In two recent cases, the Washington Supreme Court limited the enforceability of certain provisions in arbitration agreements. In both Alder v. Manor and Zuver v. Airtouch Communications, employees sought to avoid arbitrating their disputes with employers, even though they had signed arbitration agreements. In both cases the employees successfully argued that certain terms of the arbitration agreements were unfair to employees and therefore unenforceable. Importantly, the court "severed" the unenforceable provisions and left the underlying arbitration agreements intact. The key lesson from these cases, which are summarized below, is that arbitration agreements must be carefully drafted so that employees’ substantive rights are similar to what they would have in the court system. Also, arbitration agreements must be presented to employees in such a way that the employer is not seen as attempting to gain an "unconscionable" advantage in the event of a dispute.

In Zuver, an employee with fibromyalgia sued her former employer alleging disability discrimination. Since the employee had signed an agreement to arbitrate all claims, the employer attempted to prevent the employee from bringing an action in court. The agreement included the following provision: "all arbitration proceedings, including settlements and awards, under the agreement will be confidential." Washington’s Supreme Court refused to enforce this provision because it "hampers an employee’s ability to prove a pattern of discrimination or to take advantage of findings in past arbitrations." In the court system, employees are often entitled to conduct discovery concerning past employment lawsuits at the company that may relate to their case.

In Alder a nursing home maintenance worker hurt his back and was later fired. When he brought a discrimination lawsuit, the nursing home sought to enforce the employee’s signed agreement to arbitrate. The agreement included a provision stating that the employee needed to seek arbitration no later than 180 days after the event that first gave rise to the dispute. Washington law normally affords employees three years to sue for discrimination. For this reason the Supreme Court of Washington held that this provision unfairly limited the employee’s rights and was therefore unenforceable.

In each case, the Court analyzed whether provisions of the arbitration agreements were substantively or procedurally "unconscionable." That is, whether the terms of the contract or the relative negotiating power was too one-sided. Notably, the provisions the court struck down took away rights employees have in the court system.
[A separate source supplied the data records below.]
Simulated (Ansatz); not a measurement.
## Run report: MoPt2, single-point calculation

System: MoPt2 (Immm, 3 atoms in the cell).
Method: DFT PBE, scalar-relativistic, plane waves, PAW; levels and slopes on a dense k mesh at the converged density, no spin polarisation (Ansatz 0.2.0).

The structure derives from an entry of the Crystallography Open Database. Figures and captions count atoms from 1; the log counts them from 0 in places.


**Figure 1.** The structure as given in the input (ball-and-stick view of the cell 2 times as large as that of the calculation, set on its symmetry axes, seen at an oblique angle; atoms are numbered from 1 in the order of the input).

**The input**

Employers that use arbitration agreements should review them for one-sided terms that may be struck down. Also, employers should make sure that arbitration agreements are clearly written, and are presented to the employee in such a manner that the employees cannot claim they coerced into signing. For example, courts disfavor giving employees little time to consider the agreement, telling employees that they will be terminated if they do not sign the agreement, or burying the agreement to arbitrate "in a maze of fine print." Optimally, the arbitration agreement should be attached to the employment offer letter with an explanation that signing it is a requirement. Similarly, the offer letter should also inform the potential employee of other requirements, such as non-competition agreements, confidentiality agreements, employee handbooks, etc. Of course, the offer letter should also include a statement of "at-will" employment.